We like to say that we’ve visited historic places. Families
still take pictures in front Rome’s Coliseum, albeit making Facebook their
photo album. Civil War buffs take the hour-long trek across the battlefield of
Gettysburg, Pennsylvania, where one marvels at both the abject destruction of
life and the fact that anyone could survive. Dealey Plaza in Dallas is now less
a roadway than death’s arrow marker or point of infinitesimal conspiracy, take
your pick. There are thousands more locations across the planet where the
course of history changed; some mark major events, many more just points of
human progression. Few, however, mark a spot where both the world changed and
such an event will never happen again. Such a spot exists, and I have been
there. 75 years ago today, over the course of four minutes, that spot closed
the door on one horrific chapter of human history and opened up the possibility
to the end of humanity.
Today marks the 75th anniversary of Japan’s unconditional
surrender to the Allied forces. It’s the poor stepchild in WWII history—the
bombing of Pearl Harbor, invasion of Normandy, and destruction of Hiroshima are
commemorated annually by world leaders and the press. V-E and V-J days benefit
from well-photographed celebrations in Times Square—who can’t like the
exuberant images of chaos, confetti, and kissing. The contrast is even starker
when you see the small plaque embedded in the deck of USS MISSOURI (in all-caps
as a tip to my Navy friends), its few words marking the place where representatives
of the Empire of Japan signed the instrument of surrender. And in the four
minutes it took enemy and Allied representatives to exchange signatures, the
last of all world wars, as we know them, ended.

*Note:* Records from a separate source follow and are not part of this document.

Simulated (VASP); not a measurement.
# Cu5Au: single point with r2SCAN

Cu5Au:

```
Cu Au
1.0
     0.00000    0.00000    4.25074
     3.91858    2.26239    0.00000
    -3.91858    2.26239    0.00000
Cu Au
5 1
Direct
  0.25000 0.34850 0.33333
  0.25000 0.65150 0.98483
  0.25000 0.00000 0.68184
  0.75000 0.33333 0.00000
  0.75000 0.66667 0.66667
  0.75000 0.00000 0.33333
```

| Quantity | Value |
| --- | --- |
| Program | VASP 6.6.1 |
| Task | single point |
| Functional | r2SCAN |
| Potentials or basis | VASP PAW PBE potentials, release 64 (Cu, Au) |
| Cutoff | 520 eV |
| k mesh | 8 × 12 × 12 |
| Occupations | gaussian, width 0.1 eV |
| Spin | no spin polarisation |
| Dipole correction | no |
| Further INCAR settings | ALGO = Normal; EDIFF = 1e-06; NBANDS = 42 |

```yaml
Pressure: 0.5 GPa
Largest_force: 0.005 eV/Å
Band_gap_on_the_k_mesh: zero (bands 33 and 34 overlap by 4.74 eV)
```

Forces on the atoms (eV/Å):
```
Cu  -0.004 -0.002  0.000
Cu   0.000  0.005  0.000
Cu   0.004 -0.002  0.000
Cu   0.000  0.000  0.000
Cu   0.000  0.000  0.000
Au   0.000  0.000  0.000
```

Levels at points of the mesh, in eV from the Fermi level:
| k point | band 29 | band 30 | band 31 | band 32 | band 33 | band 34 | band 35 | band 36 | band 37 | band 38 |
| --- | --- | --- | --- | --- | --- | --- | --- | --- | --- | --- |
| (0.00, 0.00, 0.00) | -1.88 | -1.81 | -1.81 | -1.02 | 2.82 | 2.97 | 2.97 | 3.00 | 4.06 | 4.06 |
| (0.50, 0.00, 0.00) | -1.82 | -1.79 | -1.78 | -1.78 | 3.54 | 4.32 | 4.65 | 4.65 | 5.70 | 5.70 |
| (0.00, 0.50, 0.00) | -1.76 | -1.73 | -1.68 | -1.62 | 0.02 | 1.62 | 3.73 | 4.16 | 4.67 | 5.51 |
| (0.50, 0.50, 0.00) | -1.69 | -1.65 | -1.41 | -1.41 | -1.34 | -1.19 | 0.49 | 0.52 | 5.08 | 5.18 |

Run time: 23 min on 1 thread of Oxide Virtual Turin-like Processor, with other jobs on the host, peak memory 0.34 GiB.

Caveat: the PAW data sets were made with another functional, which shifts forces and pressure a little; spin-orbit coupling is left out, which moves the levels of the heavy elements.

Of course war didn’t go away, as USS MISSOURI and her fellow
ships were soon part of hot proxy battles in the Cold War. These were real
fights where real men and women, uniformed and civilian, fought and died,
losing limbs and loved ones. It was, unfortunately, much of the same, just on a
smaller scale.
But a world war as we know it is a thing of the past. WWII
was really the only time in history where every country and every person on the
planet was somehow involved. Governments needed to choose Axis or Allies and
bear arms in support. Every man and woman was either fighting or somehow
supporting the fight. The most distant hideaways were still under the watchful
eyes of both sides, either or both ready to pounce on any traveler.
And while the conflagration took the greatest number of lives
ever seen, we still recognize it as warfare we understand. Battlefields are
preserved with stray armaments left strategically for tourists. Monuments in
towns large and small stand to commemorate the dead, sometimes listing the
fallen by name. Looking out from the bow of USS MISSOURI, where she is now
moored in Pearl Harbor, and not even a long par-4 play away lies USS ARIZONA in
her watery grave. Above her the famous white monument hovering just above the Hawaiian
waters with each name of the dead sailors and marines carved into a marble
wall. Such commemorations have been that way since the beginning of the US
republic and for much of the rest of the world from the time of the written
word.
Another world war will get no such remembrance. Another world
war, where every nation chooses a side, when they put all of their military industry
into combat, would look nothing like the usual run up of troops getting to the
front. For the next world war would be nuclear aerial assault, with an initial
wave of missiles taking an hour or so to start the conflict and whatever
bombers that are left still flying following soon after to mop up what hadn’t been destroyed. Few would be
remembered as there would be little left. Hundreds of millions of bodies would
instantly evaporate; some might be far enough away from the blast zones to
leave a shadow of their burned remains on the pavement where they stood. The
battlefields would be where survivors remain; no memorials to the dead with record
books gone and computers destroyed.
I offer neither disarmament nor first strike as solutions to
our problems. But today would be a good time for all to reflect about what
transpired during those few minutes in Tokyo Bay 75 years ago. Since that ink
dried mankind has not tamed its bad natures. But maybe in a prayer for peace we
can resolve never let our world get to that point of no return. Success would
mean that those many veterans buried in our cemeteries did not die in vain.